2. Mix until dough is soft and pliable-you may find you have to switch to your hands, rather than keep using a spoon.
3. Turn out onto a lightly floured counter and knead for about 5 minutes, until dough is smooth and elastic.
4. Lightly butter a glass or ceramic bowl and place dough into bowl, turning it so entire surface of dough is buttered.
5. Cover loosely with a tea towel and put bowl aside in a warm place for about one hour, until dough has risen and doubled in size.
6. Meanwhile, you can make the filling.
7. To make the chipotle puree, open a can of chipotle peppers in adobe sauce and place in your blender or food processor; puree until smooth, then measure out the 2 tsp you need (you can freeze the leftovers for another use).

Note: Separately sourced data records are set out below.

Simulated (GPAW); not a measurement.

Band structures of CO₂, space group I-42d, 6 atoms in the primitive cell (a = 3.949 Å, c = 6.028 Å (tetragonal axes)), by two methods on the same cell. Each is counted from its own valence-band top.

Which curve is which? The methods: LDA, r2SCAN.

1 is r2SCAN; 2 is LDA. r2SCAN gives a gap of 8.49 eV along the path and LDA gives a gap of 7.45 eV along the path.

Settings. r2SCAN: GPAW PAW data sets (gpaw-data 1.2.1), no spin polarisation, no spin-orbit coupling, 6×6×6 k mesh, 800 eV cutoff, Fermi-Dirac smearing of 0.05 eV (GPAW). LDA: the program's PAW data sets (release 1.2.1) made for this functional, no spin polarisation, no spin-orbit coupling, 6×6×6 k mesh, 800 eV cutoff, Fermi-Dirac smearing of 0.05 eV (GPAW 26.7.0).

8. In a small bowl, toss the chicken slices with the seasonings (salt through to turmeric).
9. In a skillet over medium heat, heat the 3 tbsp of olive oil and saute the seasoned chicken slices for about 5 minutes, until chicken is no longer pinkish inside.
10. If there are any spices in the bottom of the bowl, make sure you add them to the skillet too-you want ALL the flavour!
11. Remove chicken from skillet and place in a bowl, then saute peppers and garlic until peppers are tender; this will take about 5 minutes or so.
12. Add to chicken in bowl, then let rest for a few minutes to cool down.
13. Stir in chipotle puree, cheese and coriander.
14. When your dough is ready, punch it down and divide into 12 portions; roll out each into a 6-inch circle.
15. Divide filling among the 12 circles, spooning into the centre of each.
16. Please note that I have only made this recipe once, and I found that I had a little too much filling (perhaps I bought too much chicken, I don't remember now); so don't feel that you absolutely have to use the entire chicken mixture (a little extra to snack on is a good thing).
17. Wet the edges of the dough circles with some water (or some beaten egg, if you wish) and fold the circles in half, into half-circles; pinch the edges to seal tight.
18. Brush both sides of calzones with a little olive oil, then grill over medium heat for about 5 minutes per side, until the dough is cooked and has a golden-brown appearance.
19. While this recipe calls for using the grill, I see no reason why you couldn't bake them.